The US State Department has demanded changes to the route of the Keystone XL pipeline that will delay the pipeline for at least another year:

The State Department is ordering the developer of a pipeline that would carry oil from western Canada to Texas to reroute the project away from environmentally sensitive areas of Nebraska.

That decision could delay a final U.S. decision on the project until after the 2012 election.

The decision will require an environmental review — and that could take at least a year.

TransCanada Corp. is seeking to build the $7 billion pipeline. Part of the 1,700-mile pipeline would pass through Nebraska’s Sandhills region and an aquifer that supplies water to eight states

Two senior State Department officials who are familiar with the project described the decision to The Associated Press. The officials spoke on condition of anonymity because they weren’t authorized to discuss the decision before an official announcement.

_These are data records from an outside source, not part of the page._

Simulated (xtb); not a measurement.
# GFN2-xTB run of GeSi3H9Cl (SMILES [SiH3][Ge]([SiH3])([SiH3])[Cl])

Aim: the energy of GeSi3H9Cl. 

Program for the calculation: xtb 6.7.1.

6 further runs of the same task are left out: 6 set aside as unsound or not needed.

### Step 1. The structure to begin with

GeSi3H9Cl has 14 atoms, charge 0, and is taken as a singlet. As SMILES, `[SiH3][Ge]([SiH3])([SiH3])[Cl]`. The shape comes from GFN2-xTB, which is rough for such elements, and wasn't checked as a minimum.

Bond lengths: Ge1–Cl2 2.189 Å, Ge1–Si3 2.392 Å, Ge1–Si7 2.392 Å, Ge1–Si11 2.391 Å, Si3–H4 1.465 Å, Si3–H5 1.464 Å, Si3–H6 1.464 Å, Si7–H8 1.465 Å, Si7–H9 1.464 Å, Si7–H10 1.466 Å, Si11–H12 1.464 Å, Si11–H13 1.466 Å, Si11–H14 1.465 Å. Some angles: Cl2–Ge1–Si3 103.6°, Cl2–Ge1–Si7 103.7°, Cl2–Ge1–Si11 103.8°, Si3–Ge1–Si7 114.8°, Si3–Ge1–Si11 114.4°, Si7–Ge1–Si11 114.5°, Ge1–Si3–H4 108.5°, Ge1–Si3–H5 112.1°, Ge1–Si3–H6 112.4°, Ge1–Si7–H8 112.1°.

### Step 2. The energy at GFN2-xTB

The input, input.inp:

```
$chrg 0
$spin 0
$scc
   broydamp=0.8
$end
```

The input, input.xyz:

Petroleum Economist states that this is more than a mere delay – that the pipeline is now “all but dead.”  This means that the oil from the Alberta tar sands will instead flow west, through a vastly more sensitive ecosystem, and be shipped via tanker to Chinese markets rather than to US markets.  I wrote yesterday that Obama is poised to run as a Warrior President; however, for all those victories, it is difficult to paint any of them as beneficial to US energy security, which I believe is our most vital foreign policy concern for the next half century.  This decision further weakens the president on that front ahead of the election campaign, even as he tries to defer a formal decision until after the election.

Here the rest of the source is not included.